Last week I set out to produce a series of articles reminding readers what classical Christian education is by describing what its goals are, why those goals should be valued, and what pursuit of those goals looks like at Trinitas Christian School. I used the metaphor of questions one might ask oneself when embarking on a journey. Last week the question I attempted to answer was where are we going? This week the question is why are we going there? My aim is to illustrate why the goals of classical Christian education are good ones for the people of God to pursue.
Why are we going there?
Last week I suggested that the primary goal of classical Christian education is the formation of virtuous human beings whose lives are submitted entirely to the lordship of Christ. What that means is that the culture of the school, the teachers, the structure of the classroom, the curricula, the lessons and exercises, the extra-curricular activities, even the campus itself, and certainly the parents have to be focused on the formation of human souls. This is both an offensive and defensive move. Classical Christian education seeks to prepare its students to live a good life for the sake of God, neighbor, and self. At the same time it prepares them to defend themselves, their families, and the church from the lies of Satan that come against us in so many ways.

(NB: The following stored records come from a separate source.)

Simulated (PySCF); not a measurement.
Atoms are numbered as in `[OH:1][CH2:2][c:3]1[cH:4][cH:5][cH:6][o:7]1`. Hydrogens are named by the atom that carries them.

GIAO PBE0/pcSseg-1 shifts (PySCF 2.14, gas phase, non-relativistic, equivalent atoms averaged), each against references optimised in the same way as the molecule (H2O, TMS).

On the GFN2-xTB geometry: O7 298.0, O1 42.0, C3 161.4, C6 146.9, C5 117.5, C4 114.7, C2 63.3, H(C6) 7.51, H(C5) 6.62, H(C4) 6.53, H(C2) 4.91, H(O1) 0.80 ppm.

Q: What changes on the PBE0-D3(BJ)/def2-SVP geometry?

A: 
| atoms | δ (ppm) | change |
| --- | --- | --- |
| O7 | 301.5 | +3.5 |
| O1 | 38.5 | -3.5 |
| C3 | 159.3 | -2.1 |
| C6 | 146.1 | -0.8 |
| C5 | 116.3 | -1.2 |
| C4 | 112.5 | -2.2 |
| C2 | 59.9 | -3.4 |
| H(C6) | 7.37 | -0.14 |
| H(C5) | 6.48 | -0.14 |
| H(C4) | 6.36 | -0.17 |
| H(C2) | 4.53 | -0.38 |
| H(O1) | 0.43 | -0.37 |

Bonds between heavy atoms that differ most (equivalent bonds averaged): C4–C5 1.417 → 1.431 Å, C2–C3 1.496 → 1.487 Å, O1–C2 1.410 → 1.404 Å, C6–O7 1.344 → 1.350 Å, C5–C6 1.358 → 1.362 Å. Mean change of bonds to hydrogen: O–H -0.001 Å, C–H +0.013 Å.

Preparation for these tasks looks very different from primarily preparing students to get a good job. Again, I would be remiss if I did not take this opportunity to assure readers that I am all for work—six days a week in fact—and am highly in favor of being compensated for work. Paul exhorts the Thessalonian church, and by extension us too, that you don’t get to eat if you don’t work (2 Thess. 3:10). (How’s that for compensation?) The nature of that work could be anything from President of the United States to homemaker—all noble pursuits. And classical Christian education most definitely prepares its students for noble work of any kind. The point is God’s people ought to think about jobs as secondary—or better yet as only one slice of the much larger pie that is a life well-lived, one that is marked by virtue, chief among those virtues being love of God and neighbor.
The very idea that Christians would hold the ideal of living a virtuous life surrendered to Christ as a more noble goal than getting a really high paying job is per se (through itself), a stance against one of the lies Satan is successfully peddling in our society. But there is far more to this conversation than jobs. Students who pursue the highest and noblest goals every day in classical Christian schools are being molded and shaped for a higher calling.
Have you ever looked around—oh, maybe especially in the last few weeks—and wondered if there is a generation coming that can fix the mess the world is in? Of course, we know Jesus is coming to fix it fix it, but we are called to take dominion in the meantime. We aren’t doing so hot on a lot of fronts. The church is compromising everywhere you turn. From Rome to Constantinople to London to Geneva to Lynchburg, Virginia, we are exchanging the power of the Gospel for cultural relevance. The government in the United States is more tenuous than it has been in 150 years, and I would argue largely because of the ignorance of its constituents about its founding and structures. There is no self-control among lawmakers who hold the nation’s purse strings, and there is little self-discipline in any category among Americans who have become what the Bible calls “lovers of pleasure.” I suggest we cannot continue to do what we have been doing and expect positive change.
If, however, we raise a generation of people who seek first the Kingdom of God, we might see a change of direction before the mess becomes unbearable. If we raise a generation of people who love God and neighbor, walk in faith even through the darkest of valleys, and do all their work in hope of the promises of God being fulfilled…well, just imagine the possibilities: Functional families where fathers love their wives as Christ loved the church and raise their children in the nurture and admonition of the Lord. Imagine the impact those functional families would have on the church. Can you imagine the strength and power and therefore genuine Gospel appeal of a church that does not compromise the truth about King Jesus in exchange for favorable ratings on Google from Millennials in town? And how might that impact other institutions? What if when we went to the polls there were true statesmen running for office who debated real civic issues, people who would cast out liars and swindlers and who would work within the boundaries of the nation’s laws. What if real craftsmanship returned? What if you could hire a company to do a job and trust that the job would be done well and you wouldn’t be cheated?
It may sound as if I am promoting heaven on earth. Perhaps I am, but only almost heaven on earth. Christ will return. We will eventually see a new heaven and a new earth, and we and our kids and perhaps generations to come will be its inhabitants. What are we doing to prepare for that? We and our children have eternal souls, souls that need to practice now for eternity, souls that need to be engaged now in bringing God’s kingdom to come on earth as it is in heaven, souls that should be pursuing high ideals instead of base ones. This is the business of classical Christian education, and it is good not only for the individual souls of its students, but because of the kind of lives those students will live, it is good also for the whole world. Why should we be on this path? Because achieving the goals of classical Christian education makes this world a far better place even as it prepares us for the next.